As Ken Snowden and D.L. Bullock have pointed out, the pipe organ
business continues to be vibrant and very much alive. As an economist
and organist, I have been privileged over the past few years to prepare
an annual statistical report on the economic state of the pipe organ
industry for the Associated Pipe Organ Builders of America (APOBA) and
the American Institute of Organbuilders (AIO). From that perspective,
I can attest to the strength of the industry.
APOBA consists of 34 firms involved in building pipe organs and
component parts for them. The AIO has members from over 240 different
pipe organ firms: some large, like the members of APOBA, and some small
local pipe organ service companies.
Each year the industry produces upwards of 100 new pipe organs and
an equal number of major rebuilds. In addition there are many major
additions and upgrades to existing pipe organs. Many of the pipe organ
builders have backlogs that extend out over three years or more.
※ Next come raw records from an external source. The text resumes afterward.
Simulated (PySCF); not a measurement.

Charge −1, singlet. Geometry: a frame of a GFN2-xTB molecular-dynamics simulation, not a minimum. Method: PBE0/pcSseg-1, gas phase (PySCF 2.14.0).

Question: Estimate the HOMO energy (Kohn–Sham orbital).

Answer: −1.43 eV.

The passing of the Austin Organ Company is a sad event; they built many
fine instruments during their existence and they will be missed. The
unfortunate reality is that in just about any industry there is some
inevitable "coming and going" of new firms entering and old firms
disappearing. Thus it is with the pipe organ industry. Yet, the
spirit of the industry is very much alive and scores of new instruments
are delighting organists, congregations, and audiences each year.